Figure 5. Representative stochastic approaches for action recognition. (A) Factorized HCRF model used by Wang and Mori (2008) . Circle nodes correspond to variables, and square nodes correspond to factors. (B) Hierarchical latent discriminative model proposed by Song et al. (2013) .

A multiview person identification was presented by Iosifidis et al. (2012a) . Fuzzy vector quantization and linear discriminant analysis were employed to recognize a human activity. Huang et al. (2011) presented a boosting algorithm called LatentBoost. The authors trained several models with latent variables to recognize human actions. A stochastic modeling of human activities on a shape manifold was introduced by Yi et al. (2012) . A human activity was extracted as a sequence of shapes, which is considered as one realization of a random process on a manifold. The piecewise Brownian motion was used to model human activity on the respective manifold. Wang et al. (2014) proposed a semisupervised framework for recognizing human actions combining different visual features. All features were projected onto a common subspace, and a boosting technique was employed to recognize human actions from labeled and unlabeled data. Yang et al. (2013) proposed an unsupervised method for recognizing motion primitives for human action classification from a set of very few examples.

Sun and Nevatia (2013) treated video sequences as sets of short clips rather than a whole representation of actions. Each clip corresponded to a latent variable in an HMM model, while a Fisher kernel technique ( Perronnin and Dance, 2007 ) was employed to represent each clip with a fixed length feature vector. Ni et al. (2014) decomposed the problem of complex activity recognition into two sequential sub-tasks with increasing granularity levels. First, the authors applied human-to-object interaction techniques to identify the area of interest, then used this context-based information to train a conditional random field (CRF) model ( Lafferty et al., 2001 ) and identify the underlying action. Lan et al. (2014) proposed a hierarchical method for predicting future human actions, which may be considered as a reaction to a previous performed action. They introduced a new representation of human kinematic states, called “hierarchical movements,” computed at different levels of coarse to fine-grained level granularity. Predicting future events from partially unseen video clips with incomplete action execution has also been studied by Kong et al. (2014b) . A sequence of previously observed features was used as a global representation of actions and a CRF model was employed to capture the evolution of actions across time in each action class.
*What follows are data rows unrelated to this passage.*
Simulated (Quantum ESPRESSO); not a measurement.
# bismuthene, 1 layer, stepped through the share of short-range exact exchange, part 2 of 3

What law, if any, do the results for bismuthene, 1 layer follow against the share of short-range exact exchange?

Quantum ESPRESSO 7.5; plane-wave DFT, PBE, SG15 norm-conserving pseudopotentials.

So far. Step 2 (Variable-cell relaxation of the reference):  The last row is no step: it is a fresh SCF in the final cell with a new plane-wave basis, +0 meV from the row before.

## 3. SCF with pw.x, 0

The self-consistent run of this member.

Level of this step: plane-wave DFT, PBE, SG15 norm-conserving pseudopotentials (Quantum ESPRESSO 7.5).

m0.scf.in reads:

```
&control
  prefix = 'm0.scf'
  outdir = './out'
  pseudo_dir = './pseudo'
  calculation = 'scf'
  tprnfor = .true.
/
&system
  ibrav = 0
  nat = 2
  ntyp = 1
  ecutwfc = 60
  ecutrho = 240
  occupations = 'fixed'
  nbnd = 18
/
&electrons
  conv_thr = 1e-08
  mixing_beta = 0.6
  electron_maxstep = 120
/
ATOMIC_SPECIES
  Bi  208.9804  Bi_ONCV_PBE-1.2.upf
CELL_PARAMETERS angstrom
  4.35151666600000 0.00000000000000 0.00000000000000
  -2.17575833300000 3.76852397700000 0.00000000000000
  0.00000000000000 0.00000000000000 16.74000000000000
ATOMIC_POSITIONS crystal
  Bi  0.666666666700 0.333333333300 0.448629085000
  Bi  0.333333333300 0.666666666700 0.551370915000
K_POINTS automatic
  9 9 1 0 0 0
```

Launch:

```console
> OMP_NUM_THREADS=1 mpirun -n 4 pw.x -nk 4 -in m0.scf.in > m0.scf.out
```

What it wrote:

An approach for group activity classification was introduced by Choi et al. (2011) . The authors were able to recognize activities such as a group of people talking or standing in a queue. The proposed scheme was based on random forests, which could select samples of spatiotemporal volumes in a video that characterize an action. A probabilistic Markov random field (MRF) ( Prince, 2012 ) framework was used to classify and localize the activities in a scene. Lu et al. (2015) also employed a hierarchical MRF model to represent segments of human actions by extracting super-voxels from different scales and automatically estimated the foreground motion using saliency features of neighboring super-voxels.

The work of Wang et al. (2011a) focused on tracking dense sample points from video sequences using optical flow based on HCRFs for object recognition. Wang et al. (2012c) proposed a probabilistic model of two components. The first component modeled the temporal transition between action primitives to handle large variation in an action class, while the second component located the transition boundaries between actions. A hierarchical structure, which is called the sum-product network, was used by Amer and Todorovic (2012) . The BoW technique encoded the terminal nodes, the sum nodes corresponded to mixtures of different subsets of terminals, and the product nodes represented mixtures of components.

Zhou and Zhang (2014) proposed a robust to background clutter, camera motion, and occlusions’ method for recognizing complex human activities. They used multiple-instance formulation in conjunction with an MRF model and were able to represent human activities with a bag of Markov chains obtained from STIP and salient region feature selection. Chen et al. (2014) addressed the problem of identifying and localizing human actions using CRFs. The authors were able to distinguish between intentional actions and unknown motions that may happen in the surroundings by ordering video regions and detecting the actor of each action. Kong and Fu (2014) addressed the problem of human interaction classification from subjects that lie close to each other. Such a representation may be erroneous to partial occlusions and feature-to-object mismatching. To overcome this problem the authors proposed a patch-aware model, which learned regions of interacting subjects at different patch levels.

Shu et al. (2015) recognized complex video events and group activities from aerial shoots captured from unmanned aerial vehicles (UAVs). A preprocessing step prior to the recognition process was adopted to address several limitations of frame capturing, such as low resolution, camera motion, and occlusions. Complex events were decomposed into simpler actions and modeled using a spatiotemporal CRF graph. A video segmentation approach for video activities and a decomposition into smaller clips task that contained sub-actions was presented by Wu et al. (2015) . The authors modeled the relation of consecutive actions by building a graphical model for unsupervised learning of the activity label from depth sensor data.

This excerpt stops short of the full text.